Pump Me Up traces the history of graffiti in Washington while emphasizing its inextricable ties to the burgeoning forms of local music. The exhibition highlights the vibrant scene that sprang up around Go-Go, a local form of funk pioneered by Chuck Brown and others, including the stripped-down “Go-Go graffiti” style. Started by neighborhood “crews,” this style became a hallmark of the D.C. style of graffiti writing. Around the same time, an underground hardcore and punk scene sprang up in venues like the Wilson Center and the 9:30 Club.

Ephemera, photos, flyers, posters, records, newspaper clippings, stage cloths, instruments, video loops, and much more, all largely made between 1980 and 1992, will fill the Corcoran’s Atrium and Rotunda, bringing the era to life. The exhibition includes sections on graffiti writers (notably the work of COOL “DISCO” DAN), the D.C. punk, hardcore, and Go-Go scenes, concert posters made by the Baltimore-based Globe printing press, and visual culture from the drug wars.

A 320-page publication, entitled Pump Me Up: D.C. Subculture of the 1980s, will be published alongside the exhibition. The book includes a foreword by Sarah Newman, curator of contemporary art at the Corcoran. “The Legend of COOL ‘DISCO’ DAN,” a 90-minute documentary about the storied local graffiti writer, will be released in tandem with the exhibition. The film, produced in collaboration with Joseph Pattisall, is narrated by Henry Rollins and features interviews with Chuck Brown, civil rights advocate Walter Fauntroy, Marion Barry, and graffiti writers including GO-GO TONYA F and Dan himself.

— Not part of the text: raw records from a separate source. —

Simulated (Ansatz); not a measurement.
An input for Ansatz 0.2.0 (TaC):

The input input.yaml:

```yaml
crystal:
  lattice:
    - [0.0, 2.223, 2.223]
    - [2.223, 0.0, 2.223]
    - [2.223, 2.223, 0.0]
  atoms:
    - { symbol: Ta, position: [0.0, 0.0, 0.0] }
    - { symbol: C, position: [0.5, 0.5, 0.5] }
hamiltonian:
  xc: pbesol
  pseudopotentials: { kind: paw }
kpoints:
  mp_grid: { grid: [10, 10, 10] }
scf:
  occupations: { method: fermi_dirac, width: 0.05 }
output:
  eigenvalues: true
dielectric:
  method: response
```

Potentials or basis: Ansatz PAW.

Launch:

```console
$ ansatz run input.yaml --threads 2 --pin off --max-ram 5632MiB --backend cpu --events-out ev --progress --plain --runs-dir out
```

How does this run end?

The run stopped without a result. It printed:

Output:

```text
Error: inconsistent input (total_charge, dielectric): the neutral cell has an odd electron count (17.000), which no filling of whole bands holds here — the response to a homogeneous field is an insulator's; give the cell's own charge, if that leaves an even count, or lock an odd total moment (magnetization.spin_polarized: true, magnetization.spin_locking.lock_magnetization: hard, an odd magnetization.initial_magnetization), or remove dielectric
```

Pump Me Up is curated by Roger Gastman, who began writing graffiti as a teenager in Bethesda, Maryland. Since then, he has founded and published the pop culture magazines While You Were Sleeping and Swindle, with Shepard Fairey, and authored a dozen graffiti art books including The History of American Graffiti (with Caleb Neelon; Harper Collins, 2011). In 2011 he curated, with Jeffrey Deitch and Aaron Rose, the exhibition Art in the Streets at the Museum of Contemporary Art, Los Angeles. Gastman’s film production credits include Banksy’s Exit through the Gift Shop, and the graffiti documentary Wall Writers, and he is currently directing a documentary for Sanrio/Hello Kitty on the history of the brand and its fans. Iley Brown, Caleb Neelon and Joseph Pattisall all contributed to the development of the exhibition. The exhibition is coordinated by Sarah Newman, curator of contemporary art at the Corcoran.